Posted 2:47 am  Friday, May 18, 2012


Geophysicist: Second Temblor A Sign More Quaking Ahead
By KENNETH DEAN
Staff Writer

Residents of Shelby County were awakened Thursday morning by an earthquake in the same vicinity of last week's quake.

Shelby County Emergency Management Coordinator Danny Lawrence said the quake shook the fire station where he was on duty and there was minor damage around the county, but no major damage or serious injuries were reported.

“It was a minor ground shaking that shook windows and rattled some dishes, but I haven’t been informed of any major structural damage in the county,” he said.

A statement from the Shelby County Sheriff’s Office stated an elderly woman was injured when she was thrown from her bed, but the statement said those injuries were minor.

Sheriff’s officials said the 4.3-magnitude quake occurred about three miles east of Timpson and lasted about 15 seconds.

John Bellini, a geophysicist with the U.S. Geological Survey's National Earthquake information Center, said the two quakes in one week could indicate the area might see a swarm of quakes in the area over the next few weeks.

He explained that swarms of small quakes in areas not usually affected by earthquakes are not unusual.

Bellini said he did not expect any quakes to grow in strength and he could not say whether fracking, a process used to extract oil and gas from the earth, played any role in the two quakes.
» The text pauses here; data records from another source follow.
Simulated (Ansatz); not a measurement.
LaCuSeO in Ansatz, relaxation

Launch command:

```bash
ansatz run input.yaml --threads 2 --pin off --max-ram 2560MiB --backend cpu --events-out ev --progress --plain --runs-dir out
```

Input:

Bellini said quakes strike areas where there are faults and LaRell Neilson, a geology professor with Stephen F. Austin State University in Nacogdoches, said last week there's an active fault system that runs through East Texas, stretching from Mount Enterprise along Texas Highway 84 to Timpson.
It's called the Mount Enterprise Fault.

The fault is active and delivers low-level quakes, such as Thursday's, fairly regularly. He said the last one he could recall struck the area around 1994 and measured between 3.5 and 4 on the United States Geological Survey's equipment.

Lawrence said USGS data shows there was a strong quake in the area in 1957 and then every few years, there are small quakes that most people never realize have occurred.

“These past two quakes have everyone a little uneasy right now,” he said. “If we have another then it will really get people upset, because this is not something we are used to seeing like the folks out in California.”